Comment by AnonC

Comment by AnonC 2 days ago

14 replies

Morris Chang, the founder of TSMC was reported [1] by Nikkei Asia in March 2023 as saying this about the work culture:

> "Design is the U.S.'s competitiveness. On the other hand, Taiwan, Japan and South Korea have competitiveness in manufacturing...It's also about the work culture and the people."

> The TSMC founder cited chip production equipment as an example. Because these machines are so expensive, they need to be running 24 hours a day to justify their cost. "If it breaks down at 1 in the morning, in the U.S. it will be fixed in the next morning, but in Taiwan, it will be fixed at 2 a.m."

> "If an engineer [in Taiwan] gets a call when he is asleep, he will wake up and start dressing. His wife will ask: 'What's the matter?' He would say: 'I need to go to the factory.' The wife will go back to sleep without saying another word," Chang said. "This is the work culture."

[1]: https://archive.ph/LqV4M

pradn 2 days ago

This isn't all so unusual if its written into the job description. SREs in tech companies are expected to respond within a few minutes if they're paged in the middle of the night. They are usually compensated for their oncall time, however.

Expecting a worker to come to the factory out of fear or good will is not the way. Just write it into the contract/expectations/evaluations.

  • titanomachy a day ago

    Out of the major players, Google is the only one I know of that compensates SREs for oncall time (and they do so fairly generously).

    • ranguna a day ago

      All European tech companies I know compensate fairly well for oncall.

      There's a rate for simply being on call (you'll get paid extra without even getting any calls), there's a rate that gets summed on top for actually working off hours and this rate increases depending on the time of the day you worked, whether it's the weekend or a holiday.
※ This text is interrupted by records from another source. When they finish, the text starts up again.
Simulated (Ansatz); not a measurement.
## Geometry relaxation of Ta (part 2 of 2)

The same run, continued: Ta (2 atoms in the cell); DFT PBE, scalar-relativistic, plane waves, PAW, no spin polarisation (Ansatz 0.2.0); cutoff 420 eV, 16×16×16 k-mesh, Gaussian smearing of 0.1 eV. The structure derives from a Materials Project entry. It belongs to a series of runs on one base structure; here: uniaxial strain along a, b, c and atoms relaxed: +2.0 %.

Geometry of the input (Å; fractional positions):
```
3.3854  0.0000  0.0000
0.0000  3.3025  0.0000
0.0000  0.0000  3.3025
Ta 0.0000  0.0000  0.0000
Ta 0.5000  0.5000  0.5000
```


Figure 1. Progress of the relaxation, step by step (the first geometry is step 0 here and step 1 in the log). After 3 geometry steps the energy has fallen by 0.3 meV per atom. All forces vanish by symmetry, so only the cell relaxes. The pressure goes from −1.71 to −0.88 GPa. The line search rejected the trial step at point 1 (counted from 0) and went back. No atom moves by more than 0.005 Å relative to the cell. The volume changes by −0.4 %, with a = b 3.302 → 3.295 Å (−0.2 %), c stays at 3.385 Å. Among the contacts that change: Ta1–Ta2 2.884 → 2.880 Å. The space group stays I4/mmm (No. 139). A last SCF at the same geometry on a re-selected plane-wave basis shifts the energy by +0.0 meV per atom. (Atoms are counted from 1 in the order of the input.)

      • newsuser a day ago

        Yes, in Germany all months when you are expected to in the oncall rotation are basically an addendum to your usual contract that you sign and receive more money even if nothing ever happened during your shifts.

  • mk89 a day ago

    ...and do machines really break as often as software in production? :)

mulletbum 2 days ago

As a person who runs manufacturing in the US, this is our work culture too. Also the same at the other 3 previous places I have been at. The company culture asks for something, if it is not provided, you find someone who wants to be a part of that type of culture. There is an expectation to pay for it though.

  • calf 2 days ago

    Having to wake at 2 am on call is just bad for cardiovascular health, it's really just paying for one's life at retirement age and there's no real salary that can level that. Young people have an invisibility bias in psychology, they underestimate the physical toll of late nights and workplace stressors, which is cumulative over time.

  • calf 2 days ago

    Having to wake at 2 am on call is just bad for cardiovascular health, it's really just paying for one's life at retirement age and there's no real salary that can level that.

kumarvvr 2 days ago

Sounds a lot like corporate slavery.

When the machines need to be running 24/7, why do they not hire qualified workforce that runs in 3 shifts?

Or, hopefully, the engineer who is paid to fix it is paid for their time.

  • typ 2 days ago

    As far as I know, they do. I think the bigger problem of the US manufacturing industry is that the most talented and motivated people have gravitated towards Wall Street and the "ads" companies. They not only pay significantly higher (due to cost/revenue structure) but also have a comfy working environment compared to factories.

jeffrallen 2 days ago

The west has the same work culture when the industry and the pay demand it. The difference is that it may well be the woman who tells the man she's on the way to the factory. Or the wife who tells the wife. Thank goodness for liberalism.

  • azemetre 2 days ago

    Hard to feign sympathy when companies trout the "no one wants to work" line when they always forget the second part of the statement that is always implied: "for how little we pay."

    • aidenn0 2 days ago

      "There is a shortage of qualified Software Engineers (who want to work 60 hour weeks for $40k per year)"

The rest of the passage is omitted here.